Portland has only been open 18 months. What’s the rationale behind a second restaurant?
Stuart: We have a strong team at Portland and we’ve done very well there over the past year and a half. Dan [Morgenthau] and Will [Lander, Portland’s owners] wanted to give me and the other sous chefs opportunities to grow our own careers – with the help of Merlin. We felt we could offer something slightly different at Clipstone, something a bit more fun.
How does it differ to the original?
Merlin: It has a different vibe to Portland. When you have two restaurants very close to each other they can’t be exactly the same, so Clipstone has a more everyday bistro feel. Portland is fine dining, it’s a special occasion restaurant, and a lot of its regular customers are people who work in the area. Clipstone is about giving those people who can’t always afford to eat at Portland the same style of food prepared with the same techniques and in the same spirit but at a more accessible price.
Stuart: The backbone of the project is not that far away from classical bistro dishes but dragging them into a lighter, more Portland style. The spirit of a bistro is somewhere where people can eat affordable food. I’m comfortable in the Michelin environment of Portland but I like to give more regular people good food and really make a statement in that arena. There are a lot of Michelin-starred restaurants and I want to bring the standard up in places that are more reasonable to eat in.
What is the average price?
Merlin: At Portland, including wine, it is around £70 a head. At Clipstone, it’s around half that.

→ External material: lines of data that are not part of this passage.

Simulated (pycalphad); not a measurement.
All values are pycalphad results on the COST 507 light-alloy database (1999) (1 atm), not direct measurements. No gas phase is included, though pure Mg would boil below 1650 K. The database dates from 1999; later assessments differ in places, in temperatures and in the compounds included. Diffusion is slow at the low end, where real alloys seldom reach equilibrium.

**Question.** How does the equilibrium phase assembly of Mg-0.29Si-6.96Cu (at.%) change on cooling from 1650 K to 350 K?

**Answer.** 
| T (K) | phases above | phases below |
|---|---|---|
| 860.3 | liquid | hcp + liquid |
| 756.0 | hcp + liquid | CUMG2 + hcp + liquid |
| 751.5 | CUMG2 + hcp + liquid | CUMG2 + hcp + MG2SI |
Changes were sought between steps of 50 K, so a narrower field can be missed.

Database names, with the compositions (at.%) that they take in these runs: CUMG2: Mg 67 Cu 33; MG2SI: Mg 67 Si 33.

Stuart: If you give yourself limitations, that opens up creativity rather than just having whatever you want to cook. It also requires an intelligent approach to make things as delicious as possible within that brief.
Is the offer similar?
Merlin: Portland has quite a tight 3/3/3 menu as well as snacks and we also do a tasting menu in the evening. The kitchen is tiny and the dishes we cook are intricate and very à la minute, so we wouldn’t be able to produce them at the same quality with a larger menu. Also, we get so many regulars we have to change the menu all the time to keep it fresh. At Clipstone the menu is larger and won’t change as much.
What about the design?
Merlin: Clipstone has a look that fits with Portland’s but is a bit fresher. It’s a corner site so there’s lots of windows and light coming in. It’s not much bigger, it has 50 to 52 covers if you add on the outside tables [Portland has 45 covers], but we are hoping to increase the volume by turning tables a bit more.
What’s on Clipstone’s menu?
Merlin: It features a list of dishes such as you might find at St John Bread & Wine. There are cold cuts and crudo, either paté or rillettes that we make ourselves or charcuterie, made here or bought in, and a cold fish dish with pickles and fermented vegetables. After that, the menu features five or six dishes of an average à la carte starter size but to share, and then a section from our pizza oven. There will be four main course-size dishes, but still designed to be shared, and just two desserts. One dessert, Paris-Brest, is inspired by our favourite bistro in Paris, Chez Michel.
Pizza. That’s a departure...
Merlin: We essentially bought a pizzeria and stripped it out. We have a perfectly good pizza oven in the kitchen so we thought we’d see what we could do with it. Using our bread dough at Portland, we will be making three different pizzas. We don’t want to be labelled as a pizza restaurant but it is something we are taking very seriously.
Do you have experience of cooking pizzas?
Stuart: I worked at De Superette in Ghent, which is affiliated with [Michelin-starred] restaurant In De Wulf. It’s a restaurant-cum-bakery with a large wood-burning oven that, in the morning, is used to cook bread and, in the evening, is used for pizzas, so I got a lot of inspiration from there. We’ve had success with making our own bread at Portland so we thought we would transfer those skills over. Pizza is a nice vehicle for exploring different flavours.
Merlin: I spent time in New York cooking in classic neighbourhood pizza restaurants Pasquale Jones and Charlie Bird. Most places in New York do a variation of a clam pizza and I’ve not seen that in London, so we’re doing that. We’ll also have one with potato, lardo and rosemary and another with courgettes, Irish goats’ cheese and honey. They’ll change seasonally.
Both restaurants will be very close. Will that be advantageous?
Merlin: As executive chef of both restaurants, I’ll meet the teams once a week on a Monday and liaise between the two. We might buy half a cow and use some of it for Clipstone and the rest for Portland. Because the two restaurants are close and the chefs know each other really well, it’s going to be fun.